Friday, June 21, 2013

Learning: The Treasure Within

My initial thoughts after reading this: http://www.unesco.org/delors/delors_e.pdf

The Treasure Within

There is a lot to say about this piece of writing, it is hard to pick a focus.  First let me say that I really enjoyed Delors’ artistic prose, which at times read more like a traditional Taoist text than a commission’s report on education (references to “self-knowledge” and “inner meditation”). 

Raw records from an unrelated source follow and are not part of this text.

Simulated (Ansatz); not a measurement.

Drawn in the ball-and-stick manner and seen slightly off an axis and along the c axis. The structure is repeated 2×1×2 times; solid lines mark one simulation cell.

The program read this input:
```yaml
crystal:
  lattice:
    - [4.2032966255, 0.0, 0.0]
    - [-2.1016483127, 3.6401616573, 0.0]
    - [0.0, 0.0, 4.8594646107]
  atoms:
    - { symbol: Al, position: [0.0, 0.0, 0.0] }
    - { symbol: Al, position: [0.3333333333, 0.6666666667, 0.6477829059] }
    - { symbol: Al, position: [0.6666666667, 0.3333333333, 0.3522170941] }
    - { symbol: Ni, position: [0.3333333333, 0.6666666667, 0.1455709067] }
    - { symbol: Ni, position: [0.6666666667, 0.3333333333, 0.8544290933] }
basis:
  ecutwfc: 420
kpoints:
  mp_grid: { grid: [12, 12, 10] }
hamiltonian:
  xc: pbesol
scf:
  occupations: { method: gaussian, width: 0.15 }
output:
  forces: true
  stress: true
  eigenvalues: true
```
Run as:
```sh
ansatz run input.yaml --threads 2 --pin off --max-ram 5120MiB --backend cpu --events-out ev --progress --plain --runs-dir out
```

First I have to say how ALL of his major points and recommendations hit close to home.  When colleagues asked me about this course, I would shrug and say, “Well, it probably has more to do with my work in Haiti than my work here at the high school, but I am sure it will relate”.  I couldn’t have been more wrong!  As Delors walked through the commission’s principals, findings and recommendations I found myself relating everything to my context at Middlebury High School.  I had to remind mysef that this was a report on global education, and not a report just about Vermont.  The tensions, the need to inspire learning for life, and need to allow adolescents multiple pathways, the need for equity, the need for community involvement, the role of policy makers, the mass enrollment in and focus on higher education, and more. 

But if I have to choose one thing to focus on, it has to be the major wake up call to refocus on the bigger “global picture” of learning.  In my current context I tend to get so insular in my thinking: “I need to teach these students this grammar, this vocabulary” or maybe even, “I need to prepare these students for college”.  But my role and aim as an educator is truly so much bigger than that.  I need to prepare these students to be responsible and active citizens of a global community.  My aim shouldn’t (just) be to assign grades and prepare students for an AP test or college, but to INSPIRE a PASSION for learning for life.  Delors’ words about creating understanding between cultures and knowledge of the world’s cultures really struck a chord with me as a language teacher.  Indeed, our field of learning languages and cultures, too often overlooked as an “extra” in my society, plays an essential role in education for a better world or “necessary utopia” as Delors puts it.  This is, after all, why I got into language teaching in the first place.


To summarize, the take home point for me was to be more global in my thinking about my role as a secondary educator.  Comparative education as a larger field is helping me to rethink my basic aims as an educator in the larger context of an interconnected and interdependent 21st Century global village.